As painful as it is to remember what happened at Sandy Hook Elementary School in Newtown five years ago today, it makes sense to take a look at what has changed since then to make it less likely that such a tragedy will be repeated.
What we remember – beyond all the grief and pain inflicted when a single gunman murdered 20 first-graders and six staff members – is the heroism of the staff. They did whatever they could to protect the children, led by Principal Dawn Hochsprung, who was the first to confront the gunman and the first to die.
But heroism wasn’t enough, and since that day school systems here and around the country have been forced to take a hard look at their security measures.
More schools keep their doors locked, with buzzer systems to open the door only to approved visitors. But Sandy Hook had such a system, and it didn’t keep the killer out. Still, when a gunman recently attacked a school in rural California, the locked doors seem to have deterred him.
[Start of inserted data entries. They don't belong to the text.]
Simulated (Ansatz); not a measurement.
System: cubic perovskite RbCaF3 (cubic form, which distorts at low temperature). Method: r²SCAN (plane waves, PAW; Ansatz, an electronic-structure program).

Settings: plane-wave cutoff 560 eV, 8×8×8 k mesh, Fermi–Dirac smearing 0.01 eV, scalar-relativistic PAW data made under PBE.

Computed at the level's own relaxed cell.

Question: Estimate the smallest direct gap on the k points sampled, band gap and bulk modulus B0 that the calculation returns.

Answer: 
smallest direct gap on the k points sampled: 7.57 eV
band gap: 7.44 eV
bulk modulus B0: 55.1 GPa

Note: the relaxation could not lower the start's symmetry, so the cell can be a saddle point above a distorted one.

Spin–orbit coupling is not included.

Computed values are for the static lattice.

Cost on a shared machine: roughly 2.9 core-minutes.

Many school systems have installed bulletproof glass and cameras, or have hired guards or sentries, and this may have dissuaded some attacks; it’s impossible to know. But there are no standardized criteria for the hiring and training of such guards. In some communities, like New Canaan, these people tend to be former police officers or firefighters, or other responsible adults. However, they are not armed, and having armed people on site, other than sworn police officers, raises its own serious issues.
Another consideration involves mental health. Sandy Hook Promise – a nonprofit formed by Sandy Hook families after the massacre, to help protect children from gun violence – cautions schools and parents to “know the signs” that might indicate that a young person is prone to engage in gun violence. (Learn more at www.sandyhookpromise.org.) Whether state and federal funding in the years ahead will be adequate to address such troubled individuals remains to be seen.
After Sandy Hook, this state beefed up its gun laws, although little was done elsewhere. The country is a patchwork of different laws, procedures and standards for school security, which is also true from town to town in Connecticut.
There are more than 200 school districts or authorities in this state. In the New England tradition of local control, they have a great deal of autonomy in many regards, including school security.
Connecticut has set no statewide standards and procedures for school security, but schools are required to report their security plans and lockdown drills to the state. The Hartford Courant recently reported that many schools have not complied with that mandate, which is troubling. We will have to rely on the various boards of education and school superintendents to remain alert to security needs – and on the general public to stay vigilant.
Total school security is impossible to achieve without turning our schools into virtual prisons, and that’s something that few would support. But at very least, the schools must comply with the state’s reporting requirements.